August 6, 2013 by Canadian Underwriter
Mitchell International Inc. of San Diego released last week a report on the appraisal values of insurable losses on vehicles in Canada, estimating the average final value appraisal value of collision losses at $3,162.
Mitchell, which makes software for insurance claims management and automotive repair shops, says its second-quarter data “reflects an initial Canadian average gross collision severity of $3,153, a $150 decrease over Q2/12.” The data was released Aug. 1 in Mitchell’s Industry Trends Report, Property Edition.
For collision losses, when Mitchell applied the “prescribed development factor,” the estimated final value was $3,162 for the second quarter of this year.
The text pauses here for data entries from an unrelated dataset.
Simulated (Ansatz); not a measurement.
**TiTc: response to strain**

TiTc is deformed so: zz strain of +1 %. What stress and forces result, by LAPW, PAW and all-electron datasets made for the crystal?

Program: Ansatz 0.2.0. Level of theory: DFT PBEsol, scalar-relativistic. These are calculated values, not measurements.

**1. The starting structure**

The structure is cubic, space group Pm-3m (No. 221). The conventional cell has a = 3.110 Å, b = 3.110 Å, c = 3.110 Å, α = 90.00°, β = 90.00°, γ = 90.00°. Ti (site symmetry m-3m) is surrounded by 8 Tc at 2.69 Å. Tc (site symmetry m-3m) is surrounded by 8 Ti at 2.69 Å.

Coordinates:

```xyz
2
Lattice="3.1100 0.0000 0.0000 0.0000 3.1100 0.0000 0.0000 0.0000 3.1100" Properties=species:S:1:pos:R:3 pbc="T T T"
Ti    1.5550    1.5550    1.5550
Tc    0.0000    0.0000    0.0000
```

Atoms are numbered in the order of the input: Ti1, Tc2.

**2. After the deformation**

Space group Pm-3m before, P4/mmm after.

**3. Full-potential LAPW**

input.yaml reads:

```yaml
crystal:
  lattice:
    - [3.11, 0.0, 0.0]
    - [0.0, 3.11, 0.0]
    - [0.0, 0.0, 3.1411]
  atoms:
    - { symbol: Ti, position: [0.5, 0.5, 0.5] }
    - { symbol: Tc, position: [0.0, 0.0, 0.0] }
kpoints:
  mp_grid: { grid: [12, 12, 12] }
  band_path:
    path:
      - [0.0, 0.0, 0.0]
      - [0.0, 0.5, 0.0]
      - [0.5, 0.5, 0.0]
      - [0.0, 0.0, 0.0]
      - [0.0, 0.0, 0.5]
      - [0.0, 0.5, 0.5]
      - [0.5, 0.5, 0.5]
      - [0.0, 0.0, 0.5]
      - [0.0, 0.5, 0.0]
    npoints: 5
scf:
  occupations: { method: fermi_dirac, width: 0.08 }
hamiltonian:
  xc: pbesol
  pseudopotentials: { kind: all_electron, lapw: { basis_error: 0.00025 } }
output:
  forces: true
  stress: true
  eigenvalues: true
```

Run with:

Mitchell’s prescribed development factor is essentially a method it uses to predict what the final (or actual) appraisal value will be 90 days after the quarter closes, as opposed to the “initial” appraisal value obtained when the quarter closes.
“These data are the product of upload activities from body shops, independent appraisers and insurance personnel, more accurately depicting insurance-paid loss activity, rather than consumer-direct or retail market pricing,” Mitchell stated in the report.
For the second quarter of 2013, the average actual cash value (ACV) of the vehicles in the collision losses was $14,434 and the average age was 5.37 years. In the fourth quarter of 2012, the average ACV was $13,926, the average appraisal was $3,040 and the average age was 5.61 years.
For comprehensive losses, the average initial gross Canadian appraisal value was $2,985, or $104 lower than in the same period in 2012. After applying the prescribed development factor, Mitchell projects the average appraisal value for comprehensive losses will be $2,988 for the second quarter. The average ACV of those vehicles was $14,827 and the average age was 5.65 years.
For third-party property damage, Mitchell’s Canadian industry initial average gross appraisal was $2,487 in the second quarter. It estimated the appraisal at $2,510 using the prescribed development factor. The average ACV of those vehicles was $13,081 and the average age was 6.77 years.
In a separate article in the same report, Mitchell’s vice president for industry relations, Greg Horn, noted there has been an “overall increase” in the average repair severity for sport-utility vehicles and cars.
“In general, cars have become more complex and have more painted panels such as color-coded bumpers and trim pieces,” Horn wrote.